Reuters, March 19, 2007


[Rachel's introduction: Global warming is always portrayed as a problem that lies in the future. Now a new study reveals that for the past 20 years global warming has been reducing the grain harvest in the U.S. by 44 million tons per year.]

By Timothy Gardner

NEW YORK -- Global warming has cut about US$5 billion worth of the world's most commonly grown grains over 20 years, according to a new study.

Warming temperatures from 1981 to 2002 cut the combined production of wheat, corn, barley and other crops by 40 million tonnes per year, according to the peer-reviewed study published in Environmental Research Letters on Friday.

"Most people tend to think of climate change as something that will impact the future," Christopher Field, a co-author on the study and ecology expert at the Carnegie Institution in Stanford, California, said in an e-mail response to questions.

"This study shows that warming over the past two decades has already had effects on global food supply," he added.

Not every scientist agrees that agriculture is suffering from warmer temperatures.

A draft UN report obtained by Reuters on Thursday said warming is expected to turn the planet a bit greener by spurring plant growth, but crops and forests may wilt beyond mid-century if temperatures keep rising. That report, by the Intergovernmental Panel on Climate Change, will be released on April 6.

Field said the Carnegie study was the first to estimate how much global food production has already been affected by climate change. It was funded by the Carnegie Institution and the Lawrence Livermore National Laboratory, which is managed by the University of California for the US government.

Average global yields for several of the crops suffered from warmer temperatures, with yields dropping by about 3 to 5 percent for every 1 degree Fahrenheit increase, the study said.

Average global temperatures increased by about 0.7 degree F during the study period, with even larger changes in several regions.

If the past is an indication, agriculture will also suffer going forward, Field said. "We expect future warming to continue to be a drag on yields, essentially like driving with the parking brake engaged."

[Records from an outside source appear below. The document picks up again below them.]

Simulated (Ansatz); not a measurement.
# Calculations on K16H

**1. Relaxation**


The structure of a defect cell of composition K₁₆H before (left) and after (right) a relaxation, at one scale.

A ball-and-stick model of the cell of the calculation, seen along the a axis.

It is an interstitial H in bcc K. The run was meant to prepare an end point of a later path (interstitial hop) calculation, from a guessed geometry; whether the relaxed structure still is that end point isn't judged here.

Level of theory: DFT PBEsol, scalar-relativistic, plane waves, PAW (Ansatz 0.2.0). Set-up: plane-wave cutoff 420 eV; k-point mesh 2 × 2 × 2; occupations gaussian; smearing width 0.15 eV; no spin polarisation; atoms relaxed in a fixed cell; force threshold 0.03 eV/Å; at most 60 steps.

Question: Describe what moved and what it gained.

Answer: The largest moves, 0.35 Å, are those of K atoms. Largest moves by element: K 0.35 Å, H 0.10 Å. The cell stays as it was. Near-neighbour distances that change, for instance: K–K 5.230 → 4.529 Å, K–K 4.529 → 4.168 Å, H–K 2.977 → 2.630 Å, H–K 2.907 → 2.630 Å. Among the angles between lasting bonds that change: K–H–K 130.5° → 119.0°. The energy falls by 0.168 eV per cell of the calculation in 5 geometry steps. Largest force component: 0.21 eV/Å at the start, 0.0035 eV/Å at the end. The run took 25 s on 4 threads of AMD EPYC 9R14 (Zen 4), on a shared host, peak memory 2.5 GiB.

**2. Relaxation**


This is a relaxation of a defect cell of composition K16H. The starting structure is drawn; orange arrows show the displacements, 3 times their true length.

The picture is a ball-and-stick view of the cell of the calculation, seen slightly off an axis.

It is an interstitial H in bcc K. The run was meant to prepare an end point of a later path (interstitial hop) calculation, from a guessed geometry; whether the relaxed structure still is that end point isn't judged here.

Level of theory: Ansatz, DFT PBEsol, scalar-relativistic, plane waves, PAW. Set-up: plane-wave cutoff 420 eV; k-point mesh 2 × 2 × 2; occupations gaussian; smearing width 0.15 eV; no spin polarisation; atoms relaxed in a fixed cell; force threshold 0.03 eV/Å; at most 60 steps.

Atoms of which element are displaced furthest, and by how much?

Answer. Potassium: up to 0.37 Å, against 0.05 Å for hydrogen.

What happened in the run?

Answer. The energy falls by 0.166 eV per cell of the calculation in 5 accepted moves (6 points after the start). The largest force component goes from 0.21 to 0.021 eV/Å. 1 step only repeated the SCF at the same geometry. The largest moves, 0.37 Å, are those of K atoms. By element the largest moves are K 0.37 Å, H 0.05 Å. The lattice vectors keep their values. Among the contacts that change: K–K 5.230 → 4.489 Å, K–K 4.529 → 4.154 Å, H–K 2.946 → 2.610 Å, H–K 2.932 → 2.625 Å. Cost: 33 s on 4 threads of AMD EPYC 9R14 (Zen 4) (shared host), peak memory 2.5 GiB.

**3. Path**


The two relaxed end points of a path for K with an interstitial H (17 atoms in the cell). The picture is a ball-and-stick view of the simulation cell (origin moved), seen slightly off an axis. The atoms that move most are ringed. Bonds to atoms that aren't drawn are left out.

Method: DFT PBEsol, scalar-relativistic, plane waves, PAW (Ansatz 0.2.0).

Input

The cereal crops hit by global warming account for at least 55 percent of non-meat categories consumed by humans, according to the study. They also contribute more than 70 percent of the world's animal feed.

Farmers can adapt to warmer temperatures through changing crop planting times, the varieties they grow, or the locations used for each crop, Field said. He said in the past farmers have been very adaptable to environmental challenges, but adaptation to warming can take years.